Elevation Interpolation

For each control point at distance d along a line of total length L:

fraction = d / L
h = h_start + (h_end - h_start) * fraction

This assumes the line is digitized in the direction of flow (start → end).


prepare_data()

prepare_data(
    wx: np.ndarray,
    wy: np.ndarray,
    wh: np.ndarray,
    control_points_list: list[tuple[np.ndarray, np.ndarray, np.ndarray]],
    config: dict,
) -> tuple[np.ndarray, np.ndarray, np.ndarray]

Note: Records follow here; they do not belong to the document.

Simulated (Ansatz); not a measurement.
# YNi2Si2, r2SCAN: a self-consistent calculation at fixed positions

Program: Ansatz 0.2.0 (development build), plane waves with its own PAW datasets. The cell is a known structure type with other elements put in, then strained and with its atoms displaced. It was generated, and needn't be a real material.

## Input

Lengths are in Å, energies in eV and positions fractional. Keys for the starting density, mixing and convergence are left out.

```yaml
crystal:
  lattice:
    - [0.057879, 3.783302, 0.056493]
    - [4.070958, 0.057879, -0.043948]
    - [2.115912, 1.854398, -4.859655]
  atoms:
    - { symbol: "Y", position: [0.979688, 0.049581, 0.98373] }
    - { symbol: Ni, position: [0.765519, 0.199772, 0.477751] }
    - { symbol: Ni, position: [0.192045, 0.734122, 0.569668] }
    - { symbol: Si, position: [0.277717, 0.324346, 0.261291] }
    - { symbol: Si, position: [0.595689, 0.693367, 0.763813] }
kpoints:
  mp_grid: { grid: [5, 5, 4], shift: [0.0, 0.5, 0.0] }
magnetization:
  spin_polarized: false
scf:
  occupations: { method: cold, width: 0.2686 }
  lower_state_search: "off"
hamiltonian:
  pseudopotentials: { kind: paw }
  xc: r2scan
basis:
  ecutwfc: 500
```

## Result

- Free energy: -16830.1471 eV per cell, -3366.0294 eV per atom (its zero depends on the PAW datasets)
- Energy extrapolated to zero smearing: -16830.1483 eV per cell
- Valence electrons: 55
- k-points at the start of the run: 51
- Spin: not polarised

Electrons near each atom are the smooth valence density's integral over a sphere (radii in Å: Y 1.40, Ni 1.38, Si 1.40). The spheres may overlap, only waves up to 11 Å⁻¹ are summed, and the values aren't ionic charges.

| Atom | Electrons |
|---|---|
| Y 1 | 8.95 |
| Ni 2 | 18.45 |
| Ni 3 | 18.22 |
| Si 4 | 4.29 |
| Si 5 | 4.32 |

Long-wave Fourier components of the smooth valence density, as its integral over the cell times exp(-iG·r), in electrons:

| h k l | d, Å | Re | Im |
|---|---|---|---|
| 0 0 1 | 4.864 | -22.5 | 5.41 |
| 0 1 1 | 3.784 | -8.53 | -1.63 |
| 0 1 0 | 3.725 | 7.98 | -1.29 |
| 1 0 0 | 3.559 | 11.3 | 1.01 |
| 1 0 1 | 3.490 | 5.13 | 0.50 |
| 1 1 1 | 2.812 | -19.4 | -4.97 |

Merge observation wells with one or more control point sources, then remove near-duplicate points.

Parameters

Parameter Type Required Description
wx np.ndarray Yes X coordinates of observation wells.
wy np.ndarray Yes Y coordinates of observation wells.
wh np.ndarray Yes Head values of observation wells.
control_points_list list Yes List of (cx, cy, ch) tuples, one per control point source. Pass [] if no control points.
config dict Yes Full configuration dictionary. Uses config["min_separation_distance"] for duplicate removal.

Returns

tuple[np.ndarray, np.ndarray, np.ndarray] — Three 1-D arrays (all_x, all_y, all_h) after merging and duplicate removal.

Merging Logic

  1. Observation well arrays are placed first.
  2. Each (cx, cy, ch) tuple from control_points_list is appended in order using np.concatenate.
  3. The merged arrays are passed to remove_duplicate_points() with min_dist = config.get("min_separation_distance", 0.0).

Exceptions

Exception Condition
ValueError A control_points_list item is not a 3-tuple, or arrays within a tuple have mismatched lengths, or merged arrays have mismatched lengths.

Notes

  • None inputs for wx, wy, wh are treated as empty arrays.
  • None entries in control_points_list are silently skipped.
  • If min_separation_distance is absent from config or <= 0, no duplicate removal is performed.
  • The nugget override array cp_n returned by load_line_features() is not passed to prepare_data() — it is handled separately in the main pipeline.

Example

from data import load_config, load_observation_wells, load_line_features, prepare_data

cfg = load_config("config.json")
wx, wy, wh = load_observation_wells(cfg)

cp_x, cp_y, cp_h, cp_n = load_line_features(cfg["data_sources"]["linesink_river"], cfg)

all_x, all_y, all_h = prepare_data(wx, wy, wh, [(cp_x, cp_y, cp_h)], cfg)
print(f"Total data points after merging: {len(all_x)}")